[OC] U.S. states (selected) vs OECD countries: Health spending as % of GDP/GSP vs life expectancy (2020–2022)

    by itchynisan

    3 Comments

    1. **Data & Methods**

      * OECD countries: X = current health expenditure (CHE) as % of GDP (2022), Y = life expectancy at birth (2022). Data from OECD Health Statistics / *Health at a Glance 2023*.
      * United States (total): CHE%GDP (2022) and life expectancy 76.1 years (2021, NCHS) shown as a separate star marker.
      * U.S. states: X = personal health care (PHC) expenditures per capita (CMS State Health Expenditure Accounts, 2020) divided by state GDP per capita (BEA, 2020), shown as PHC%GSP. Y = state life expectancy at birth (2021, NCHS State Life Tables).

      **Key caveat**

      * OECD points (and US total) use **CHE%GDP** (full current health spending).
      * U.S. states use **PHC%GSP**, which covers personal health care only and excludes some components in CHE. State vs country spending levels are therefore not 1:1 comparable, but all definitions are applied consistently within each group.

      **Years**

      * States: spending 2020, life expectancy 2021.
      * US total: spending 2022, life expectancy 2021.
      * OECD countries: spending and life expectancy 2022 (or nearest in the OECD tables).

      **Sources**

      * OECD Health Statistics / *Health at a Glance 2023* (`https://www.oecd.org/health/health-data.htm`)
      * CMS State Health Expenditure Accounts (`https://www.cms.gov/data-research/statistics-trends-and-reports/national-health-expenditure-data`)
      * BEA GDP by State (`https://www.bea.gov/data/gdp/gdp-state`)
      * NCHS life expectancy & state life tables (`https://www.cdc.gov/nchs/`)

      **Tools**

      * Figure created in Python using `pandas` and `matplotlib` from the above sources only, with all points computed directly from published values or simple ratios.

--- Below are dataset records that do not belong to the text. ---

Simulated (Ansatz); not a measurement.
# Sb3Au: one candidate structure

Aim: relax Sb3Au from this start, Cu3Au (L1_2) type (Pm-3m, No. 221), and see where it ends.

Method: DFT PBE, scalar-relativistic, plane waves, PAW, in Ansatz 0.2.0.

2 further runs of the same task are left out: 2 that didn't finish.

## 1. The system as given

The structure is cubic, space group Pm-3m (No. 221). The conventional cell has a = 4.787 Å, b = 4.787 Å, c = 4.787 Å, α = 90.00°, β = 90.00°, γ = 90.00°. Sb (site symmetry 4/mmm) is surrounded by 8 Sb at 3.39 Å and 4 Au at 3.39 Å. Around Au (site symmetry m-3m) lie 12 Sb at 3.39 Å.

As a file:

    2. I believe that every “life expectancy at birth” chart is dominated by (1) how much effort the healthcare system puts into saving the lives of challenging deliveries e.g. premature births, (2) how good the healthcare system is at supporting mothers and babies during the first months.

      Which is fair enough! But when most people read a chart with the title “life expectancy” their mind jumps to thoughts about old people, not babies, so it can feel misleading.

      I’d love to see you do this chart but for life expectancy for 10yo children, say. Or 20yo adults.

    3. Clean, easy to read chart (saving perhaps some font size and color issues?) Well-cited sources? Detailed methods? This is the sort of post we need more of!